The European Commission has given the green light to the planned merger of Ziggo and Vodafone Netherlands. The two companies will be merged in a 50-50 joint venture, with a Vodafone executive becoming the CEO. The approval was not without conditions: Vodafone must sell its fixed business in the Netherlands. The ACM has also signalled it could reconsider wholesale cable access regulation.
Telecompaper has written previously about the strategic rationale of the merger, which is driven by the need to offer a complete package of fixed and mobile services, as KPN does, and to reduce costs in order to continue to pay dividends. The overlap between the two companies is limited, and there will be little change to market shares. Vodafone had 123,000 fixed broadband customers at the end of June, while Ziggo counted 197,000 mobile subscribers in March (Q2 results will be reported 04 August).
Vodafone Thuis, the mobile operator's fixed business, has quickly built up a position as challenger on the Dutch market. As such, the required sale of the fixed business in an attempt to safeguard competition is not a surprise. The most likely buyer is Tele2, which while spending a great deal of time and money building its own mobile network, has neglected its fixed business and needs the additional scale if it hopes to turn a profit.
The EC clearly sees Vodafone Thuis as offering potential for shaking up the competition and enriching the Dutch market. Vodafone NL's own former CEO said in late 2014 when the company started scaling up its fixed activities: "9 out of 10 households is a customer of KPN or cable, there is hardly any choice for the consumer. An alternative is truly needed." In addition to KPN and Ziggo, the other players on the Dutch fixed market are Tele2, Online (M7), Caiw (CIF), Delta, smaller cable operators and independent FTTH operators. In theory, they are all potential bidders for Vodafone Thuis. The over 100,000 Vodafone customers would help any of them pass an important milestone in terms of scale.

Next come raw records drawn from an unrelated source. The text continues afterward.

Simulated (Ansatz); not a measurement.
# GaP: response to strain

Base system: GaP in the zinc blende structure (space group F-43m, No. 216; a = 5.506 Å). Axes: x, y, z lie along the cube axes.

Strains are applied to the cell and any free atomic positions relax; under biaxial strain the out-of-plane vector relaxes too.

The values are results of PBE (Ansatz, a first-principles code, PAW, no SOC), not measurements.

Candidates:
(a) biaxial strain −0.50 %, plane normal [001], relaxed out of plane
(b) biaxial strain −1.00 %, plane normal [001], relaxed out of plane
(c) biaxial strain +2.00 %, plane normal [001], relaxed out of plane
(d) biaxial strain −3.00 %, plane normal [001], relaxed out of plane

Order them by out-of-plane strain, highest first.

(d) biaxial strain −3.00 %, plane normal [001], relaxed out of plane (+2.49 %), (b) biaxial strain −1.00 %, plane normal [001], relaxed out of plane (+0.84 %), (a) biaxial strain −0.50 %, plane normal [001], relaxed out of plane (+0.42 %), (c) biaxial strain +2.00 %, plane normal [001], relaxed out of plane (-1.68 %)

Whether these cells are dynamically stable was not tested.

KPN aside (and which must be ruled out as buyer for competition reasons), Tele2 is the biggest player, with 347,000 fixed customers, but the Dutch operator's cash flow is practically negative. Vodafone also said in its statement on the EC's approval that it could do a deal for MVNO network access with the potential buyer, suggesting Tele2 is not the most likely candidate. This points to the smaller fibre players, such as Caiway and Fiber.nl (which already bought Stipte). These companies are taking advantage of the quickly growing FTTH market in the Netherlands and may be interested in also adding mobile to the mix. Vodafone is active on both DSL and FTTH, but it is unknown the split in its customer base.
The announcement from the EC also brought some interesting comments from the Dutch regulator ACM. Its request to investigate the Vodafone-Ziggo merger was rejected by the EC, but the ACM has suggested it may yet have more to say about the deal. In a statement issued shortly after the EC's announcement, the ACM said it will look at whether current regulation needs to be "adjusted or strengthened" in order to ensure enough network access options for rivals of the two big players on the Dutch market.
This suggests the long-running debate about wholesale cable access in the Netherlands may be open again. The ACM ruled out imposing network access obligations on Ziggo in its last analysis of the fixed broadband market, which coincided with Ziggo's merger with UPC. Its latest regulations maintaining wholesale access obligations for KPN's network took effect at the start of this year, but it could be tempted to accelerate the process of a new market analysis, in particular given the growing importance of quad-play packages in the market. This may just be a warning from the Dutch regulator, but it sounds like Ziggo and Vodafone's honeymoon may not last long.